Governor plans to appeal US Army Corps of Engineers decision on Pebble Mine
Alaska Gov. Mike Dunleavy’s administration announced that it would file an administrative appeal to challenge the U.S. Army Corps of Engineers decision to deny a key permit for Northern Dynasty’s proposed Pebble copper and gold project in Southwest Alaska.
In a statement released on Jan. 8, the governor’s administration said, “The flawed decision by the Alaska District creates a dangerous precedent that will undoubtedly harm Alaska’s future and, any potential project can fall victim to the same questionable standards. We have to prevent a federal agency, in this instance, the Alaska District of the Army Corps of Engineers, from using the regulatory process to effectively prevent the state from fulfilling a constitutional mandate to develop its natural resources.”

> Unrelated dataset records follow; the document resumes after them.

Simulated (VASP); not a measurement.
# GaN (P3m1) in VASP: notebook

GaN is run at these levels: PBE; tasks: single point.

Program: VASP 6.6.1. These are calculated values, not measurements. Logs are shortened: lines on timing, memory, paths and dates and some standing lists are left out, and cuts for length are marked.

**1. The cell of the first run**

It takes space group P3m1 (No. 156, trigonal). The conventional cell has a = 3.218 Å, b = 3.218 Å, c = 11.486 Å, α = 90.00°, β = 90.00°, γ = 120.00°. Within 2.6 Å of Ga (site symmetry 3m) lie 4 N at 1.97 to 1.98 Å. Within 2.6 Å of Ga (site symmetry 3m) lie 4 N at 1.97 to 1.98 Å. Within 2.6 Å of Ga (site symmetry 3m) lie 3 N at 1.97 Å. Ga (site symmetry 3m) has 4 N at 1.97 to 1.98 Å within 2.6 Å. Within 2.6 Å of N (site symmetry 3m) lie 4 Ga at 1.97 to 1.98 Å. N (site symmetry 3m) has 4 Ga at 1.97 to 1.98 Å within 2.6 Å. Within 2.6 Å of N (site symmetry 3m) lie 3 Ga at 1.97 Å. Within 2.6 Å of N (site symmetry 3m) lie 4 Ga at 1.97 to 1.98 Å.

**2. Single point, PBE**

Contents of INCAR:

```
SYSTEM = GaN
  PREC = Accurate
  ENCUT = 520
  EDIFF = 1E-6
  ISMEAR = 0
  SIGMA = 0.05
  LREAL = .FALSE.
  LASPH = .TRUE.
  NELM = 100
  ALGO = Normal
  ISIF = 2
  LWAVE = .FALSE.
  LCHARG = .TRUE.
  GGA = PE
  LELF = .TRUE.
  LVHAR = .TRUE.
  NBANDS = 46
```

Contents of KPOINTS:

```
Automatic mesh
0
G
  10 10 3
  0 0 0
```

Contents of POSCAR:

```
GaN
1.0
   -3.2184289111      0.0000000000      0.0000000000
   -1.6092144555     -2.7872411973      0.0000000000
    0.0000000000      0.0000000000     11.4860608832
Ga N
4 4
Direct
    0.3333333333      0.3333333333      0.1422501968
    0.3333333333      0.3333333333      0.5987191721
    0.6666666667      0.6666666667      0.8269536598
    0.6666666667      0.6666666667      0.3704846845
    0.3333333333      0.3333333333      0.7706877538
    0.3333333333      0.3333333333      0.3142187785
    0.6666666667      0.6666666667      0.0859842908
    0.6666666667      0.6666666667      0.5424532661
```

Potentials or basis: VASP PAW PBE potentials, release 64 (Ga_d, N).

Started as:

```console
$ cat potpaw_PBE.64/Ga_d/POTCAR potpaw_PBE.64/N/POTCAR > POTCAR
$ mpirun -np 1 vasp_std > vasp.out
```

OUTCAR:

The U.S. Army Corps of Engineers rejected a permit for the mine in November under both the Clean Water Act and the Rivers and Harbors Act. However, the Corps left open a path for Pebble to administratively appeal the decision.
Pebble has not yet filed that appeal, said Mike Heatwole, a spokesman with developer Pebble Limited Partnership. It has until Jan. 25, a Corps spokesman told the Anchorage Daily News.
Alaska acting attorney general Ed Sniffen said the state will ask the Corps’ Pacific Ocean Division to send the decision back to the Alaska District for a “more thorough review consistent with the law.”
“The Division ignored Corps’ long-standing guidance that required it to tailor mitigation requirements to recognize Alaska’s unique position of holding more intact wetlands than any of the lower 48 states combined. Instead, the Division is requiring mitigation measures that are simply impossible to meet in Alaska,” said Sniffen.
Alaska’s U.S. Sens. Lisa Murkowski and Dan Sullivan have denounced the Pebble project for not meeting required environmental standards, and President-elect Joe Biden has said he’ll move to stop it from ever being developed.
“The Alaska District’s decision has far-reaching and ominous implications for our rights as a state to develop our resources for the benefit of all Alaskans, whether its mineral deposits like Pebble, or oil and gas on the North Slope, or other resources anywhere in the state,” said Department of Natural Resources Commissioner Corri Feige. “The Alaska Constitution specifically directs us to develop our resources in the public interest. When a federal agency arbitrarily tries to deprive us of our rights with the stroke of a bureaucrat’s pen, we simply must challenge that action.”
Dunleavy has not expressed a position on the mine but has said he supports a fair permitting process. Critics say he and his administration have taken numerous steps showing that he supports the mine.
If built, the mine would be located about 200 miles southwest of Anchorage, near headwaters to the valuable Bristol Bay salmon fishery, generating concern among many Alaskans that development there will threaten the fishery.